Neither could I understand the passionate declarations of love for a being that nobody could see. Your family, your puppy and the new bull-calf, yes. But a spirit away off who found fault with everybody all the time, that was more than I could fathom. When I was asked if I loved God, I always said yes because I knew that that was the thing I was supposed to say. It was a guilty secret with me for a long time. I did not dare ask even my chums if they meant it when they said they loved God with all their souls and minds and hearts, and would be glad to die if He wanted them to. Maybe they had found out how to do it, and I was afraid of what they might say if they found out I hadn’t. Maybe they wouldn’t even play with me anymore.

  As I grew, the questions went to sleep in me. I just said the words, made the motions and went on. My father being a preacher, and my mother superintendent of the Sunday School, I naturally was always having to do with religious ceremonies. I even enjoyed participation at times; I was moved, not by the spirit, but by action, more or less dramatic.

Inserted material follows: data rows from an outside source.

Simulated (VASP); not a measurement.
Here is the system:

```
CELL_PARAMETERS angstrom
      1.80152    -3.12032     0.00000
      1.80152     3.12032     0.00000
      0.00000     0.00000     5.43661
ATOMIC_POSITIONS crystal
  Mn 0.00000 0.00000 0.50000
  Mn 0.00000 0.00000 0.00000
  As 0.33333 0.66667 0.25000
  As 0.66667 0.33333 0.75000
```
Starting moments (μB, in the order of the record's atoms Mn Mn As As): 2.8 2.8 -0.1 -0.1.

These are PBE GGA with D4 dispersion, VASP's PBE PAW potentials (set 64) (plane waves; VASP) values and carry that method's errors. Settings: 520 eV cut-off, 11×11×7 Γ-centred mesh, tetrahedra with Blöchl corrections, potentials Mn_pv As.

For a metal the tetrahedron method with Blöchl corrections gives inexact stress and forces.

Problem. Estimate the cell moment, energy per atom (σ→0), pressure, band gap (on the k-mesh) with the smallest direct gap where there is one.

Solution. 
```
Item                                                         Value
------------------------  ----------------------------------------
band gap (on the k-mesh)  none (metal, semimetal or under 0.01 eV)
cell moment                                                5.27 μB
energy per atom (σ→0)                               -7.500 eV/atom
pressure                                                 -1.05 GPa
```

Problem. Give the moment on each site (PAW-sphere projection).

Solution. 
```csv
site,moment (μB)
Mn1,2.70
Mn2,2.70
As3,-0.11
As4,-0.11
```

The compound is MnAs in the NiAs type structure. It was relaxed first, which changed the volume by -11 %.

  I liked revival meetings particularly. During these meetings the preacher let himself go. God was called by all of His praise-giving names. The scenery of heaven was described in detail. Hallelujah Avenue and Amen Street were paved with gold so fine that you couldn’t drop a pea on them but what they rang like chimes. Hallelujah Avenue ran north and south across heaven, and was tuned to sound alto and bass. Amen Street ran east and west and was tuned to “treble” and tenor. These streets crossed each other right in front of the throne and made harmony all the time. Yes, and right there on that corner was where all the loved ones who had gone on before would be waiting for those left behind.

  Oh yes! They were all there in their white robes with the glittering crowns on their heads, golden girdles clasped about their waists and shoes of jewelled gold on their feet, singing the hallelujah song and waiting. And as they walked up and down the golden streets, their shoes would sing, “sol me, sol do” at every step.

  Hell was described in dramatic fury. Flames of fire leaped up a thousand miles from the furnaces of Hell, and raised blisters on a sinning man’s back before he hardly got started downward. Hell-hounds pursued their ever-dying souls. Everybody under the sound of the preacher’s voice was warned, while yet they were on pleading terms with mercy, to take steps to be sure that they would not be a brand in that eternal burning.

  Sinners lined the mourner’s bench from the opening night of the revival. Before the week was over, several or all of them would be “under conviction.” People, solemn of face, crept off to the woods to “praying ground” to seek religion. Every church member worked on them hard, and there was great clamor and rejoicing when any of them “come through” religion.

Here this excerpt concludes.